2110-4 Royal Vista Way N.W. 403-241-5511

It was one of the frostiest nights of the year and we set out for some steaming comfort food.

One obvious solution is Vietnamese food — pho in particular — and all that comes with it.

About a month ago, Pho Van kicked off its second location in Calgary, this one in a spanking new building in the Royal Vista business park that’s a bit of a construction zone.

The place is roomy, bright and unadorned; perhaps a few decorative touches will come in time.

A warm greeting we received continued throughout our stay as did the quick and efficient service.

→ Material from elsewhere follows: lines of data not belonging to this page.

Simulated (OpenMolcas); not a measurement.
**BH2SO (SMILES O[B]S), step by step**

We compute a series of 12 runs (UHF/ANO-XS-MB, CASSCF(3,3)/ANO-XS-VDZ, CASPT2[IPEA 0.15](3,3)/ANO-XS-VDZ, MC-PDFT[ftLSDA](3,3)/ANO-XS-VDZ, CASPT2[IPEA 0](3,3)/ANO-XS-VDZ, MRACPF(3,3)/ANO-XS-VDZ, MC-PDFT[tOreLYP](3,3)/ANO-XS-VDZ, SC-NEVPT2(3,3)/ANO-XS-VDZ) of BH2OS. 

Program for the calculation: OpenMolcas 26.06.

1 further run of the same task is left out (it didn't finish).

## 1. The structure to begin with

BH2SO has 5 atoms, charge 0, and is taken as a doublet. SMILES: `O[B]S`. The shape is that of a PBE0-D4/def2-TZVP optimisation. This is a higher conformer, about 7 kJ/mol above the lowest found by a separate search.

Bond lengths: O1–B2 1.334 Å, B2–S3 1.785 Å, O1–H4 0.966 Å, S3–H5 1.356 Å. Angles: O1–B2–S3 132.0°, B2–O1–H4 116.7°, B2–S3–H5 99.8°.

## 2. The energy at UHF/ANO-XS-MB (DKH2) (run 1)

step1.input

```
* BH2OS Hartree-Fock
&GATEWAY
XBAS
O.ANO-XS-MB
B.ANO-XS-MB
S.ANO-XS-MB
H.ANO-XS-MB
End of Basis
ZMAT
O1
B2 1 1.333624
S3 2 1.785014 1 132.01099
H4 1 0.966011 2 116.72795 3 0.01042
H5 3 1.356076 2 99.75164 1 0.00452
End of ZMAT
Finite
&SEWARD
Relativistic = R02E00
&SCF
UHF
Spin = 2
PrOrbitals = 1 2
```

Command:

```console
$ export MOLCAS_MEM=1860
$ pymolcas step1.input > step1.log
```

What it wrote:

Pho Van has all the Vietnamese menu mainstays so familiar throughout Calgary, though a few unique offerings are in the mix.

One of those are the onion cakes ($7.30), essentially two large, snipped savoury doughnuts with a lightly crispy exterior and doughy insides.

Their green onion accents, slightly chewy texture and muted sweetness won us over.

Onion cakes – an Edmonton favourite that needs a bit more Calgary love. Bill Kaufmann / Postmedia

“These are way more popular in Edmonton than here — I don’t think anyone else in Calgary has them,” said our host.

They’re definitely a rarity in this town, I agreed. Pity.

Our hosts also offer an unusually large variety of Vietnamese beverages — milk, coconut and watermelon teas along with fruit slushes and bubble drinks.

Hina latched on to a passion fruit slush with popping strawberry bubbles ($5.50), a fun drink.

Its sweetness was at a high pitch, as was the deliciousness, and the strawberry bubbles exploded in the mouth.

Passion fruit slush. Bill Kaufmann / Postmedia

A round of prawn salad rolls delivered a trio of tautly wound cylinders bulging with vermicelli noodles and seafood ($7.40).

Meanwhile, Hina dug into a large bowl of rare beef ball pho ($12) well-stocked with pinkish meat and a savoury-fragrant flavour.

Rare beef ball pho. Bill Kaufmann / Postmedia

Mizue’s bowl of bun, or vermicelli, was loaded with deliciously marinated beef, grilled shrimp and spring rolls over which she poured a cup of fish sauce.

Supplying some crunch was crushed peanuts, cucumber and shredded carrots.

Shrimp, beef and spring roll bun. Bill Kaufmann / Postmedia

This was a lot of food and became part of a considerable take-out haul that would be lunch enough for all of us the next day.

I dipped my chopsticks and porcelain spoon into a selection I hadn’t seen before — the big stick noodle soup with sliced pork ($13.95).

Big stick noodle soup. Bill Kaufmann / Postmedia

This sported a gently flavoured pork broth fringed with romaine lettuce that took on the accents of its fresh basil, deep-fried onions and other veggies.

Thin slices of pork floated on the broth and I dredged up little bits of ground chicken hiding among its slippery thick rice noodles.

We’d have been negligent if we didn’t sample our favourite of the phos — the spicy satay ($11.50).

Pho Van’s version eschews peanuts but has the spicy zest and generous portions of beef we crave.

But its broth doesn’t have the rich texture and substance that we find in our favourite satay pho.

All in all, Pho Van was a flavourful and friendly encounter that made facing the Arctic vortex a tad less daunting.

 

Three-and-a-half stars (out of five)

Vietnamese cuisine

PRICE: entrees around $14

LICENSED: yes

DRESS: casual

HOURS: 10:30 a.m.-9 p.m. Sun.-Thurs.; 10:30 a.m.-10 p.m. Fri.-Sat.